1

I want to extract data from a page with the DOMCrawler of Symfony2. This is the page where I want to get data from: http://kovv.mavari.be/kalender.aspx

But I want it after a post, when you click on 'zoek' (no parameters in dropdowns), that's the page I want! Now I have : $html = file_get_contents("http://kovv.mavari.be/kalender.aspx");

But obviously it will load the first page without a post. Is there a way that I can load the page with a post? or do I need to save the page to my local drive first?

UPDATE:
This is my code now:

$post = http_build_query(array(
    'ctl00$ContentPlaceHolder1$ddlGeslacht' => 'Heren',
    'ctl00$ContentPlaceHolder1$ddlReeks' => '',
    'ctl00_ContentPlaceHolder1_ddlDatum' => ''
));

$options= array('http' => array(
    'method'  => 'POST',
    'header'  => 'Content-type: application/x-www-form-urlencoded',
    'content' => $post
));

$context  = stream_context_create($options);
$html = file_get_contents('http://kovv.mavari.be/kalender.aspx', false, $context);

But the html is still not changed, it's still the first page without post..
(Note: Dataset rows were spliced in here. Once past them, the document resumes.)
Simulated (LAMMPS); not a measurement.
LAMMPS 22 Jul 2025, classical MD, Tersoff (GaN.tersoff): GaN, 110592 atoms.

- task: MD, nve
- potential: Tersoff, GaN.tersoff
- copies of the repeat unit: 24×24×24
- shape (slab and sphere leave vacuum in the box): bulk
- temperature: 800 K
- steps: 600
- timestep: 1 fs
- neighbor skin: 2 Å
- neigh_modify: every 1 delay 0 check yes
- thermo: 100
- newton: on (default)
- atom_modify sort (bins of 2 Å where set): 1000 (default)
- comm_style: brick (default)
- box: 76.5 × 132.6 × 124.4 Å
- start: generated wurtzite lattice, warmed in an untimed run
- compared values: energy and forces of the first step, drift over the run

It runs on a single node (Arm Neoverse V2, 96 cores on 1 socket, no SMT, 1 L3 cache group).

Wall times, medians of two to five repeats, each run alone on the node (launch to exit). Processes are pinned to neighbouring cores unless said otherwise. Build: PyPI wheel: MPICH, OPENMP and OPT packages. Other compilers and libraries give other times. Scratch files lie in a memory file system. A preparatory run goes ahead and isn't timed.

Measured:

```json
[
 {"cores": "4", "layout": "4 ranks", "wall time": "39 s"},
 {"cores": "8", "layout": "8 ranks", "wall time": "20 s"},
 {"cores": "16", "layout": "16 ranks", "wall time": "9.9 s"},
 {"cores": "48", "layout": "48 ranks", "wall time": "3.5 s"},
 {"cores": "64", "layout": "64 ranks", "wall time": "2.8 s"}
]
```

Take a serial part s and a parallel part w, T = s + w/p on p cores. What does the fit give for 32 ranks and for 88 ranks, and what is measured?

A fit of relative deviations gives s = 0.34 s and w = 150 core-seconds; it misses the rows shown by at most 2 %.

UPDATE 2: This is what I have now:

$url = "http://kovv.mavari.be/kalender.aspx";
$regs=array();

$cookies = '../src/VolleyScout/VolleyScoutBundle/Resources/doc/cookie.txt';

// regular expressions to parse out the special ASP.NET
// values for __VIEWSTATE and __EVENTVALIDATION
$regexViewstate = '/__VIEWSTATE\" value=\"(.*)\"/i';
$regexEventVal  = '/__EVENTVALIDATION\" value=\"(.*)\"/i';

$ch = curl_init();

curl_setopt($ch, CURLOPT_URL, $url);
curl_setopt($ch, CURLOPT_RETURNTRANSFER, TRUE);
curl_setopt($ch, CURLOPT_FOLLOWLOCATION, TRUE);
curl_setopt($ch, CURLOPT_SSL_VERIFYPEER, FALSE);
$data=curl_exec($ch);

$viewstate = $this->regexExtract($data,$regexViewstate,$regs,1);
$eventval = $this->regexExtract($data, $regexEventVal,$regs,1);

$postData = '__VIEWSTATE='.rawurlencode($viewstate)
    .'&__EVENTVALIDATION='.rawurlencode($eventval)
    .'&ctl00_ContentPlaceHolder1_ddlGeslacht=Heren'
    .'&ctl00$ContentPlaceHolder1$ddlReeks'
    .'&ctl00_ContentPlaceHolder1_ddlDatum'
    .'&ctl00$ContentPlaceHolder1$btnZoek:zoek'
;

curl_setOpt($ch, CURLOPT_POST, TRUE);
curl_setopt($ch, CURLOPT_POSTFIELDS, $postData);
curl_setopt($ch, CURLOPT_URL, $url);
curl_setopt($ch, CURLOPT_COOKIEJAR, $cookies);

curl_setOpt($ch, CURLOPT_POST, FALSE);
curl_setopt($ch, CURLOPT_URL, $url);
curl_setopt($ch, CURLOPT_COOKIEFILE, $cookies);

$data = curl_exec($ch);

echo $data;

curl_close($ch);

But I still get the page without a post, am I missing something?

nielsv
  • 6,540
  • 35
  • 111
  • 215
  • Change the form for `zoek` to your own script and do a curl from there to get the search results from their site. – Joran Den Houting Jan 14 '14 at 11:01
  • Maybe you need to add the button to the post as well (`ctl00$ContentPlaceHolder1$btnZoek:zoek`)? Beside the obvious, the page submits a lot of information in the request (`__VIEWSTATE ` ,`__EVENTVALIDATION `), just look at it in a browser. Maybe there's something more than meets the eye… – nietonfir Jan 14 '14 at 11:38
  • Tried to add the btn but still no result :( – nielsv Jan 14 '14 at 12:01

1 Answers1

2

You have to use the context param of file_get_contents and pass an stream context object to send an post request.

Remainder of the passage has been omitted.